10 September, 2013

Impeach Earl Warren

I wrote this a year go, but after screening the film The Butler this weekend, I was reminded of it.

It's hard to be certain what triggers a memory. In this case it may have been something to do with disability discrimination or perhaps a billboard sign, but I think it was the disrespect that is so often directed at President Obama, disrespect that is so clearly racial in its underpinnings. Some may not even realize that this is what drives their behavior, but I have no doubt.

I grew up in the South, born in Virginia. My mom was born in Arkansas. My two namesakes, a grandfather and an uncle, were born in Georgia and in Arkansas, respectively. At the same time I have spent the last two-thirds of my life living in the North - which harbors just as much racism as the South, by the way, and in some ways it's worse.

I had hoped we, as a country, were further along the road to diversity equality than we are. It hurts. I saw so much ugliness growing up, and I want it to disappear forever.

After retiring from the pulpit in the late 50s, my maternal grandparents moved into a home in Little Rock only a few blocks from Central High, although a couple of years after the integration crisis. I can remember seeing large roadside billboard signs shouting "Impeach Earl Warren." Warren was the Chief Justice of the Supreme Court that unanimously decided Brown v. Board of Education.

Those signs are the old dormant memory that was triggered, and it's been on my mind of late. As a third grader, I never got much of an answer when I wondered aloud what the signs were about. My parents sheltered me, I guess, from racism, but perhaps from other races as well. My brother has always asserted that my parents moved us to Virginia Beach rather than Norfolk to avoid a growing black population. Schools were one step beyond separate but equal, and you chose which one you wanted to go to. Except when there was little choice, whites preferred to stay in white majority schools and blacks in black majority schools. Voluntarily.

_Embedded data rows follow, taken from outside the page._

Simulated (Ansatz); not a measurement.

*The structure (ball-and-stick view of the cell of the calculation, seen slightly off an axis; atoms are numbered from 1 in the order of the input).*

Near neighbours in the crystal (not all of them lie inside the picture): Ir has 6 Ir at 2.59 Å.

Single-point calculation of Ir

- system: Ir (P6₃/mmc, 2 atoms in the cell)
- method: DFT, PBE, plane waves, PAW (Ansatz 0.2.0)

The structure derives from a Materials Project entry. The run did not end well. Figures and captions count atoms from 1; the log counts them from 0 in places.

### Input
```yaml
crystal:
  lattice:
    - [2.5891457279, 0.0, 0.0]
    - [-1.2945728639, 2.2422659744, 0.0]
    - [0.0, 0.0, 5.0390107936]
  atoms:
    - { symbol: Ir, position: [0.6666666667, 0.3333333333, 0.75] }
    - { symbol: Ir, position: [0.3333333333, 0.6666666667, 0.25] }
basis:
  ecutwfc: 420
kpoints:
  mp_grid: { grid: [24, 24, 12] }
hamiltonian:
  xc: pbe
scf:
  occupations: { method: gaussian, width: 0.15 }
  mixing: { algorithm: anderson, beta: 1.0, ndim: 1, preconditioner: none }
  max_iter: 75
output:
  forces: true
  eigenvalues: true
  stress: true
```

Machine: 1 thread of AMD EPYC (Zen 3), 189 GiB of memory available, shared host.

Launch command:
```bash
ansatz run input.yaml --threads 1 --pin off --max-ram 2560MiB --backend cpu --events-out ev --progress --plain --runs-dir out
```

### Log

That separation was clearer in Virginia Beach of that era. In fact, it's remarkable that I never shared classroom space with a black student until I started teaching college in Utica. That's after twelve years of public schooling (scattered among three states), four years of college, and five years of graduate school. It wasn't by choice.

In the late 60s, I saw a fraternity brother jump out of his chair and cheer when he learned of the shooting of Martin Luther King, Jr. and another brother make it clear that he would blackball any prospective pledge who was black - not the terminology that was used, by the way.

Ugh. There is more to dredge up but no reason to. I know racism when I see it - no matter how subtle it is, no matter how much in denial is its owner. It runs far deeper that I thought though, and the way our president is treated is evidence of that. Perhaps the next generation will be the one to make a difference. In the meantime, I shall continue to do my part and question verbally those whose words or actions are racist or discriminatory. As I observe my polarized country today, my head tells me it's going to get worse before it gets better. Sigh.

What will it take for us to accept finally that diversity - in each of its forms - is not a threat and, in fact, makes us stronger?